From 175e6dc224e330fb18bfc6444e8fba53792ab500 Mon Sep 17 00:00:00 2001
From: ifilot <ivo@ivofilot.nl>
Date: Thu, 24 Aug 2023 12:11:46 +0200
Subject: [PATCH 1/9] Improving installation instructions

---
 docs/installation.rst | 19 +++++++++++++------
 1 file changed, 13 insertions(+), 6 deletions(-)
diff --git a/docs/installation.rst b/docs/installation.rst
index 27ab8e6..59278ea 100644
--- a/docs/installation.rst
+++ b/docs/installation.rst
@@ -11,6 +11,7 @@ available to you:
 * `Eigen3 <https://eigen.tuxfamily.org>`_ (matrix algebra)
 * `Boost <https://www.boost.org/>`_ (common routines)
 * `TCLAP <https://tclap.sourceforge.net/>`_ (command line instruction library)
+* `CMake <https://cmake.org/>`_ (build tool)
 
 On Debian-based operating systems, one can run the following::
 
@@ -21,6 +22,9 @@ On Debian-based operating systems, one can run the following::
    is to use `Debian for Windows Subsystem for Linux (WSL) <https://apps.microsoft.com/store/detail/debian/9MSVKQC78PK6>`_.
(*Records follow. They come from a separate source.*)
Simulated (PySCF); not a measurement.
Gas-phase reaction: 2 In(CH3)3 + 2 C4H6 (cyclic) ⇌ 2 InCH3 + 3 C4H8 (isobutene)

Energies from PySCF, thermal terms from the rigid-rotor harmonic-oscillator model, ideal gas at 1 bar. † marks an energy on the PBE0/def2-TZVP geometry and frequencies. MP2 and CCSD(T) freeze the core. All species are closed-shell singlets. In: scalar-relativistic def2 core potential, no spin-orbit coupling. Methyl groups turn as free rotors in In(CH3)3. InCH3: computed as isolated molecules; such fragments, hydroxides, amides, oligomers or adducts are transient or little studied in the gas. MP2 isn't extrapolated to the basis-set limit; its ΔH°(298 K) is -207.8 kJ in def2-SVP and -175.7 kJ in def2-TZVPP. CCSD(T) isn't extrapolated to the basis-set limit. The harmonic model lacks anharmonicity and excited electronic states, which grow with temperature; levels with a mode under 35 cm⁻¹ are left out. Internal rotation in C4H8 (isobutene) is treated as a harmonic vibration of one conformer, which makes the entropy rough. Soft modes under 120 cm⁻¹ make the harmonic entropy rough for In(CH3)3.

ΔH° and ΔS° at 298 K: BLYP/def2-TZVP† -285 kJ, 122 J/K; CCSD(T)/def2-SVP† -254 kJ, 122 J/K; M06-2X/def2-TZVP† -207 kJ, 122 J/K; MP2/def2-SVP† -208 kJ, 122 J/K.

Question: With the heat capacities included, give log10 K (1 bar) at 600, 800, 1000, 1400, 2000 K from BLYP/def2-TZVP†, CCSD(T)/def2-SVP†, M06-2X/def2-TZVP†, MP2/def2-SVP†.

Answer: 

    The compilation instructions below can be readily used.
 
+.. warning::
+   In order to compile for GPU using CUDA, one needs Eigen3 version **3.4.0** or higher.
+
 Compilation
 -----------
 
@@ -47,8 +51,8 @@ CUDA support
    version 2, you can use CUDA from the Linux environment under Windows.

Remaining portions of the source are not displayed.